In votes taken in June and July, council members voted unanimously to deny a request for a special use permit (SUP) for Ready 4 Change.
That’s because the SUP required the applicant to provide evidence that the requested use was “more compatible” with the neighborhood than the previous permitted use — a day-care center. Those who spoke in support of the counseling center request did not present evidence to satisfy that standard.
Those who spoke against the request included the site manager for East Side Homes and area residents. The Rev. Phillip Taylor said residents of the community were “perplexed” by the idea of putting a business that would serve drug addicts and sex offenders across the street from a park where children play every day.
“Good program,” he said. “It needs to be in another area, in an area where it’s already zoned for professional services.”
Then, at the July meeting of the Asheboro Planning Board, the East Side Improvement Association (ESIA), which owns the property, requested the zoning changes for the buildings on a 3.3-acre parcel of land bounded by Brewer and Franks streets. In a unanimous vote, planning board members approved the request.
There are three buildings on the old Central School property. Until 1965, when the buildings were shuttered as part of school integration, the campus was the hub of community activity, school-related and otherwise. In 1981, the ESIA purchased the then-dilapidated buildings and slowly renovated them, recreating the community hub.
Dr. Donnellia Gladden-Green, representing the ESIA, challenged the legality of Anderson’s request Thursday night. State statute says a city clerk shall deliver a written statement from a resident or property owner about a proposed amendment, modification, or repeal to a zoning ordinance if it is delivered at least two business days before a vote on the proposal. Anderson’s statement was delivered on Aug. 7.
Gladden-Green said that the statement lists Deneal McNair as the applicant, but that the ESIA is the applicant. She said Anderson had no “standing” to submit a statement because he is not a resident of East Side Homes — and that East Side Homes had no legal standing either because it is not a North Carolina-registered entity, but a wholly-owned subsidiary of the ESIA. She added that delaying a decision also would cause “significant injury” to ESIA.
City Attorney Jeff Sugg explained that a rezoning matter is a legislative process, not a quasi-judicial proceeding where rules of evidence and strict standards for standing would be applicable.
Council member Jane Redding made a motion to continue the hearing until the council’s Oct. 4 meeting.
Mayor David Smith said that he thought a continuance was necessary, but that he was concerned that 60 days was too long.

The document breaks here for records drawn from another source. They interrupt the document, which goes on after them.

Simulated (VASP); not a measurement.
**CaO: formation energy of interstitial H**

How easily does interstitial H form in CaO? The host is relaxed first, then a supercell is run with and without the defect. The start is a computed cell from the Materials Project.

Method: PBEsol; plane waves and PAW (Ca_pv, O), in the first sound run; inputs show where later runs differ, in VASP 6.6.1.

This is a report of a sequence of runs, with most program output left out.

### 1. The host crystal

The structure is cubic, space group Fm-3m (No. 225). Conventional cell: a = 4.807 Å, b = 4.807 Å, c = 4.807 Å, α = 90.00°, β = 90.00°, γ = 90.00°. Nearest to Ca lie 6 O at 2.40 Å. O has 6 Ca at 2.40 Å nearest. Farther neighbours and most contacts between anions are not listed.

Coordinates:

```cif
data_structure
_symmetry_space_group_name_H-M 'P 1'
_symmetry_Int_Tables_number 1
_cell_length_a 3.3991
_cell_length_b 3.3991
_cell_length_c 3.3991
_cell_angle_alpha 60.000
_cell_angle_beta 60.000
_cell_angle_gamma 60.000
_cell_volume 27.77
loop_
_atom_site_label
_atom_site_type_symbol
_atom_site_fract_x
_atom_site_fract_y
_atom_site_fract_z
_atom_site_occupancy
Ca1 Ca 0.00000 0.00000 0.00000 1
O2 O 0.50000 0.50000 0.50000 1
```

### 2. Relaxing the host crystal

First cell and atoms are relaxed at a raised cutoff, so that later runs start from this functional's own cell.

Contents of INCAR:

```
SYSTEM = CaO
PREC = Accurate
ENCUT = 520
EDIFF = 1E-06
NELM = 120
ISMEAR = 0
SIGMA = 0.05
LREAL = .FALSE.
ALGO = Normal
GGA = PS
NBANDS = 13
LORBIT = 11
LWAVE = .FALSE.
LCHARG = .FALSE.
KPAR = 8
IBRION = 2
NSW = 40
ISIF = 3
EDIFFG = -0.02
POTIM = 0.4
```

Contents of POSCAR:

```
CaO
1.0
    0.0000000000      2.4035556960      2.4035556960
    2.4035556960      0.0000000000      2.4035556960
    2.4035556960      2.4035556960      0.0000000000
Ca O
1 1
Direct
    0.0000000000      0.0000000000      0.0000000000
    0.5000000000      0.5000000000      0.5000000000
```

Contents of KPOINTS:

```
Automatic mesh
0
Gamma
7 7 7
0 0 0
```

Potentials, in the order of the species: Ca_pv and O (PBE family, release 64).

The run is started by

“This is not news,” he said. “This is not new. It has been going on for months. I personally believe that just because the opponents have just now obtained counsel is a shortcoming on their part.”
Redding amended her motion to continue the hearing until September.
A side note
In a related matter, the ESIA questioned whether council member Katie Snuggs had a conflict of interest that would prevent her from voting on the case.
State statutes say that a board member shall not vote in a legislative land use matter (such as a rezoning) if the outcome is reasonably likely to have a direct, substantial and readily identifiable personal financial impact.
Snuggs said the case would not have any financial impact on her.
Smith asked if she wanted to be excused from participating. She said no. He asked if other council members wanted Snuggs to be excused from the case. None of the council members spoke up.
“I believe Mrs. Snuggs is qualified to hear this case,” Smith said.